LIVE REVIEW: Rolo Tomassi @ Electric Ballroom, London
Tonight’s been a long time coming; first announced shortly after their last tour, revered progressive post-hardcore outfit ROLO TOMASSI play their largest ever headline show at Camden’s Electric Ballroom. To support, they’ve brought two bands that occupy opposite ends of the sonic spectrum; the abrasive, pummelling HERIOT and the atmospheric, self-styled “loud pretty noises” of post-metal-meets-blackgaze quartet HOLY FAWN.

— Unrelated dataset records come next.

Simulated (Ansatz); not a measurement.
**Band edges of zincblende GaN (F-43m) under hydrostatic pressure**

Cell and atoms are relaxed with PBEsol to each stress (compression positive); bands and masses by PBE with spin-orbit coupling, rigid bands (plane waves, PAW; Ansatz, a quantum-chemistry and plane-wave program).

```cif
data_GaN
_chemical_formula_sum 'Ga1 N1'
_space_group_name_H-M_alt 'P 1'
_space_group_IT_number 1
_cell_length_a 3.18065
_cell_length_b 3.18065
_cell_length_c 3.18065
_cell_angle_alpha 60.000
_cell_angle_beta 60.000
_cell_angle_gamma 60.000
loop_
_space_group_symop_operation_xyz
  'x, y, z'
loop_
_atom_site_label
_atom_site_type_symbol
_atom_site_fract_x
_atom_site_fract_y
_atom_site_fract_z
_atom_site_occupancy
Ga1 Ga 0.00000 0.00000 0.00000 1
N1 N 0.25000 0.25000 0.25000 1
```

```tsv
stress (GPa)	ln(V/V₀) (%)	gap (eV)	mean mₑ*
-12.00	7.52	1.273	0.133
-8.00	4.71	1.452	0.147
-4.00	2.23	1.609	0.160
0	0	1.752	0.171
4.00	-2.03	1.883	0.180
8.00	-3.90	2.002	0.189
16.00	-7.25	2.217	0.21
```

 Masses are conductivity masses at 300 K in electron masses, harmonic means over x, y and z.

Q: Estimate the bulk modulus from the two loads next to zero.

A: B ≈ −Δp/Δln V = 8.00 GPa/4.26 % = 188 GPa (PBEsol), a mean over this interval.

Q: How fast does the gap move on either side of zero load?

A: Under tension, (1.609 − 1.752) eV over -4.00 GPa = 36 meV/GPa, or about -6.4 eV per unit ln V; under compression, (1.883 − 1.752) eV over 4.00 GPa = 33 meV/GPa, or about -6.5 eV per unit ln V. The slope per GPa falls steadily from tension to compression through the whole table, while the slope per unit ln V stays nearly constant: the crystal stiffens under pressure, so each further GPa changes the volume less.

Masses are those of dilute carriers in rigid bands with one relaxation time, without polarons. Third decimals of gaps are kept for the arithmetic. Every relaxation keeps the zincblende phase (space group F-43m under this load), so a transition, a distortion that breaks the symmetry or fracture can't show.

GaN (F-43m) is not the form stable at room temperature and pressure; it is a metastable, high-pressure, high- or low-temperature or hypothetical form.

The former of those doesn’t fuck around; they stride onstage calmly before unleashing an onslaught of riffs interspersed with industrial noise. Brand new song Demure – released just yesterday – is cataclysmic. Already arguably their best song yet, it takes on an even more crushing dimension tonight, the staccato guitar punctuating the air like a sledgehammer through concrete. There’s a slight mishap in the middle they laugh off, thanking the crowd for seeing them before subjecting the room to another barrage. Near Vision threatens to induce whiplash with its tectonic breakdown, while the one-two punch of Profound Morality and Cleansed Existence to close their short, but filthy set is a bruising experience that leaves the crowd and their necks more than a little tenderised.
Rating: 9/10
In stark contrast, HOLY FAWN are ethereally beautiful even in their heaviest moments. On record, they meld tender atmospheric elements and synths with shoegaze, post-metal and blackened moments to create a moving experience. Live, it’s all that and more; those calm moments are brighter, more moving, and when those guitar crescendos hit, they do so with tectonic force. Instead of bearing you down under the weight though, it’s a transcendent experience that only deepens the emotional force and connection. It feels like a culmination of emotion, an outpouring that sweeps up the entire room in its path. Their set is weighted almost equally across their first EP and two albums, flowing from opener Candy from that first EP The Black Moon, while later plunging into phenomenal latest album Dimensional Bleed with Death Is A Relief and Void Of Light, the former of which concludes in a searing, blackened crescendo that threatens to escape the rafters. There’s a reason their fanbase is so devoted, and tonight’s life-affirming, excruciatingly beautiful performance proves it.Â
Rating: 10/10
“We’re all returning to the start / It could be different but it’s not”; so opens Almost Always, ROLO TOMASSI‘s first song. At least tonight, at their biggest headline show to date, it couldn’t be further from the truth. They’ve come a long way from their glitchy mathcore beginnings to exemplifying some of the best in forward thinking heavy music, encompassing enormous emotional and sonic spectrums. That’s shown very literally as the fraught yearning of Almost Always gives way to the frantic shrieks of Cloaked, though it too shifts between gorgeous melody and acerbic heaviness, and To Resist Forgetting completes a blistering opening run.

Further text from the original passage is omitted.